Web_Scraper

Introduction

This Python program is a web scraper that extracts data about graphics cards from a specific website. It uses the BeautifulSoup library to parse the HTML content of the website and requests library to fetch the web page.

Requirements

  • Python 3.x
  • BeautifulSoup library (beautifulsoup4)
  • Requests library (requests)
  • Openpyxl library (openpyxl)

You can install the required libraries using pip:

pip install beautifulsoup4 requests openpyxl

How to Use

  1. Clone this repository or download the files.

  2. Open a terminal or command prompt and navigate to the project directory.

  3. Run the Python script app.py:

app.py
  1. The program will start scraping data from the website and display the brand, name, and price of each graphics card on the console.

  2. Once the scraping is complete, the program will save the data to an Excel file named Graphics Card.xlsx.

Configuration

You can modify the URL in the scrape_graphics_cards_data() function inside the app.py file to scrape data from a different website or adjust the parameters as needed.

Output

The program will generate an Excel file Graphics Card.xlsx containing the scraped data. Each row in the Excel file represents a graphics card and includes the columns Brand, Name, and Price.

Disclaimer

This web scraper is provided for educational and informational purposes only. Please be respectful of the website’s terms of service and scraping policies. Always obtain proper authorization before scraping any website, and use the scraper responsibly and ethically.

Source Code: app.py

from bs4 import BeautifulSoup
import requests
import openpyxl


def extract_brand_name_and_title(name):
    # Split the name and return the first word as the brand name and the rest as title
    brand, title = name.split(' ', 1)
    return brand, title


def scrape_graphics_cards_data():
    try:
        # Create a new Excel workbook and set up the worksheet
        excel = openpyxl.Workbook()
        sheet = excel.active
        sheet.title = "price"
        sheet.append(['Brand', 'Name', 'Price'])

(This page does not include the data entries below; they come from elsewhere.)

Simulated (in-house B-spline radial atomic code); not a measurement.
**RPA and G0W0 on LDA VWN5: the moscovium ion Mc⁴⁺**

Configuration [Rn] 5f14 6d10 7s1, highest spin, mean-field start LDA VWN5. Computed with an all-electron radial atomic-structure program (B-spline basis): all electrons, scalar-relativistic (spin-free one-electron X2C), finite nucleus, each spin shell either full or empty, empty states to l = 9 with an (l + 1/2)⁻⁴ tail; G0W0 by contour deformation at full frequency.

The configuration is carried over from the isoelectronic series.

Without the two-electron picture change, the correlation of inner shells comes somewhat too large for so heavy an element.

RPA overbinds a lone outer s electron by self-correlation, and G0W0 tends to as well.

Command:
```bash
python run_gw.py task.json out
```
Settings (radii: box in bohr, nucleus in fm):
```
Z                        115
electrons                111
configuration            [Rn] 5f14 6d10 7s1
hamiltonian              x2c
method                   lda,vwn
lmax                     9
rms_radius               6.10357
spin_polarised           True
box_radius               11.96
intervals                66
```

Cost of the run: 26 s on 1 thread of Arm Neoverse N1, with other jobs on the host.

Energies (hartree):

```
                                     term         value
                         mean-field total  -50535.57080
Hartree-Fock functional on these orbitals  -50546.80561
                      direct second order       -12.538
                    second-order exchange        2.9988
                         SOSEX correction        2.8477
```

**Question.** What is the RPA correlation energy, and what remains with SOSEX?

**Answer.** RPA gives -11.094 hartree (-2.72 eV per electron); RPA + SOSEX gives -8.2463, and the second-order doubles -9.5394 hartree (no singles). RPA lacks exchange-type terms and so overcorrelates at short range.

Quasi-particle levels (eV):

        url = 'https://www.techlandbd.com/pc-components/graphics-card?sort=p.price&order=ASC&fq=1&limit=100'
        response = requests.get(url)
        response.raise_for_status()

        # Parse the HTML content
        soup = BeautifulSoup(response.text, 'html.parser')

        # Find all product cards on the webpage
        cards = soup.find('div', class_='main-products product-grid').find_all(
            'div', class_='product-layout has-extra-button')

        for card in cards:
            # Extract the product name
            name = card.find('div', class_='name').a.text

            # Split the name to get the brand and title
            brand, title = extract_brand_name_and_title(name)

            # Extract the product price
            price = card.find('div', class_='price').span.text

            # Print the product details and add them to the Excel sheet
            print(brand, title, price)
            sheet.append([brand, title, price])

        # Save the Excel file
        excel.save('Graphics Card.xlsx')

    except Exception as e:
        print("An error occurred:", e)


if __name__ == "__main__":
    # Call the main scraping function
    scrape_graphics_cards_data()